British Universities Film & Video Council

moving image and sound, knowledge and access

Life As It Is: The Dziga Vertov Collection

The Kinonedelja – Online Edition in the Austrian Film Museum brings together the earliest work of Russian film director and theoretician Dziga Vertov. We provide a guide to the Museum’s Vertov collection, including his contribution to the Kinonedelja (Kino-Week) newsreels, now published online.

adelheid-heftbergerAbout the author: Adelheid Heftberger is curator of the Vertov Collection at the Austrian Film Museum, Vienna. She holds MA degrees in Slavic studies and comparative literature.

We leave the film studio for life, for that whirlpool of colliding visible phenomena, where everything is real, where people, tramways,  motorcycles, and trains meet and part, where each bus follows its route,  where cars scurry about their business, where smiles, tears, deaths, and taxes do not obey the director’s megaphone Dziga Vertov (20 March 1927)

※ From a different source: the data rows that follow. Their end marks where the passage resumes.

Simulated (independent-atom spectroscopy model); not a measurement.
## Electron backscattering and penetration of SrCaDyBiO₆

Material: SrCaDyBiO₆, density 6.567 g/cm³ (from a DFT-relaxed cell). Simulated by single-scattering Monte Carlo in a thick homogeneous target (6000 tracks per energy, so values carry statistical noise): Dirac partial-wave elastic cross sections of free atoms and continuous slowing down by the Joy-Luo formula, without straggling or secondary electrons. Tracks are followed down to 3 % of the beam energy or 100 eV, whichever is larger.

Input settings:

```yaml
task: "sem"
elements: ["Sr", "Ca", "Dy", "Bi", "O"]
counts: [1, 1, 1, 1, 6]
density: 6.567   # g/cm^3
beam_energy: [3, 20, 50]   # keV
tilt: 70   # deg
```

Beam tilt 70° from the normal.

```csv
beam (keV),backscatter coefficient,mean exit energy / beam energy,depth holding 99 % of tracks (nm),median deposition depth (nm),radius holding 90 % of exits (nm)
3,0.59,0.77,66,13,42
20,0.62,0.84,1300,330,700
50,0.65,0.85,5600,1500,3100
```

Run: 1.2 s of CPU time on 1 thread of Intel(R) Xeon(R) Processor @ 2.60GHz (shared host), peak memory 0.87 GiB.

One couldn’t sum up his approach to film more fervently than the Russian director Dziga Vertov himself. The creator of well-known films like Man With A Movie Camera (1929), Enthusiasm (1930) or Three Songs of Lenin (1934), had also been a prolific writer and theorist when it came to propagating his Kinoglaz theory. Vertov can be seen as a predecessor to TV or online journalism – to shoot, process and project the images as fast as possible:

 Twelve Minutes-Project of mobile film projection unit. Only twelve minutes transpire from the arrival time at the show location to the beginning of the screening – Dziga Vertov (Artistic Calling Card)

Another idea that Vertov nourished continuously was that of establishing a footage library, which could be used by everyone who was willing to work in accordance with his Kinoglaz theory. Material would arrive from all over, coming from a ‘humanity of kinoks’. One of Vertov’s earliest ideas was to create an army of ‘film scouts’ in order to abandon the notion of a single author and proceed to mass authorship, ‘not a coincidental but rather a necessary and all-encompassing global review of the world every few hours.’ Mobility, interactivity and accessibility are the key-terms to describe this way of working, and would also describe the Internet fairly well. Vertov spoke of a ‘negative of time’, the ‘possibility of seeing without boundaries and without distances’ and even of a ‘remote control of the camera.’

Vertov published many articles. Among the most famous ones are his early manifestos, speeches delivered to his fellow filmmakers and Soviet officials, composed treatments, scenarios and charts to visualize his complex montages. Most of these documents are held in the renowned Russian State Archive of Literature and Arts (RGALI) in Moscow, donated by his widow and co-worker Elizaveta Svilova after Vertov’s death in 1954. But she kept some of the most interesting documents for herself, later bequeathing them the Austrian Film Museum.

Vertov2

Dziga Vertov (Austrian Film Museum)

In order to understand better how parts of these precious documents found their way out of Russia, we need to look at some developments in the cinema context in Vienna in mid-1960. In 1964 two young film enthusiasts, Peter Konlechner and Peter Kubelka, founded the Austrian Film Museum, because they saw the need to establish a different film culture to the one already in place. Already from the start they included Russian films, especially the Russian Avant-garde, in their screenings. But Vertov had been on their agenda even before setting up the Film Museum and its own cinema – Peter Konlechner presented Vertov’s Man With A Movie Camera on 23 April 1963 in the films club he headed at the Technical University. As early as 1967, the Austrian Film Museum started to collect films, writings, photographs, posters and other documentation relating to (and created by) the Soviet filmmaker and the same year the Film Museum published the first German translation of his selected writings. Five years later, in 1972 Peter Kubelka and Edith Schlemmer restored Vertov’s early sound film classic Enthusiasm, and in 1974 Peter Konlechner and Peter Kubelka presented a large-scale Vertov exhibition at the Albertina. In organizing these projects, the Film Museum established a close relationship with Vertov’s widow and artistic collaborator, Elizaveta Svilova. Between 1970 and 1974 Svilova donated part of Dziga Vertov’s personal collection and papers to the institution, thus laying the foundation of what is now the Vertov Collection at the Austrian Film Museum.

« previous     1 2 3    next »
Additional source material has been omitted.